The announcement was given by the EU Commissioner for Energy and Climate Action, Arias Cañete, during the press conference on the discussions between the EU Council and Parliament and the progress in negotiations on three legislative proposals under the clean energy package: the regulation on governance of the Energy Union and the two directives on renewable energy and energy efficiency.

Cañete has stressed that there are currently four different groups for four different targets within the European Union: the aforementioned 35% group; a group of member states aiming for a target over 30%, but “far away from 35%”; a group which sticks to the idea of a 30% target; and another group composed of countries with different lower targets.

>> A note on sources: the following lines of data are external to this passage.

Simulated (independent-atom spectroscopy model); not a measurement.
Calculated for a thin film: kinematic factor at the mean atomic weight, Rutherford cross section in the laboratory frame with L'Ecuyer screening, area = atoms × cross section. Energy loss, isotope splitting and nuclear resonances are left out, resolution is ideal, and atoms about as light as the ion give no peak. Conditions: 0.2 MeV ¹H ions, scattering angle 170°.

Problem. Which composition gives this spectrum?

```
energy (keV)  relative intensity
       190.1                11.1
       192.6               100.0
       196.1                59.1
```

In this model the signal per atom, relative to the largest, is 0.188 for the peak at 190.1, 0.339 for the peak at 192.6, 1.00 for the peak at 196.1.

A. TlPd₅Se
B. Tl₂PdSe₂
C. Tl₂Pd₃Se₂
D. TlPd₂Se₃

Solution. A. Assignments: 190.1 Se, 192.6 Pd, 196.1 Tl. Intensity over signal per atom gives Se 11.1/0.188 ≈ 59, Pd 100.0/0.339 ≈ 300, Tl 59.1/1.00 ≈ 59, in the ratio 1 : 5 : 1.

Cañete has also stated that current negotiations on the final target are still difficult and that several issues must be solved before a final agreement will be reached. “For this reason, the European Presidency has put a compromise proposal with different level of ambitions and flexibility,” the Energy Commissioner added. The alignment of Italy and Spain with the 35% group, however, may facilitate the reaching of a final agreement, which is expected to be announced on Wednesday.

The European Parliament had approved in January the proposal submitted by its Committee on Industry, Research and Energy (ITRE), to set an EU 2030 renewable energy target of 35%, while the European Council had later proposed, instead, a flexible target of up to 32-33%.

That Spain and Italy have changed their mind on final EU target for renewables, on the other hand, is not only due to the formation of possibly new more green-oriented governments, but also to a renewed interest and growing investments in solar and renewables in both countries.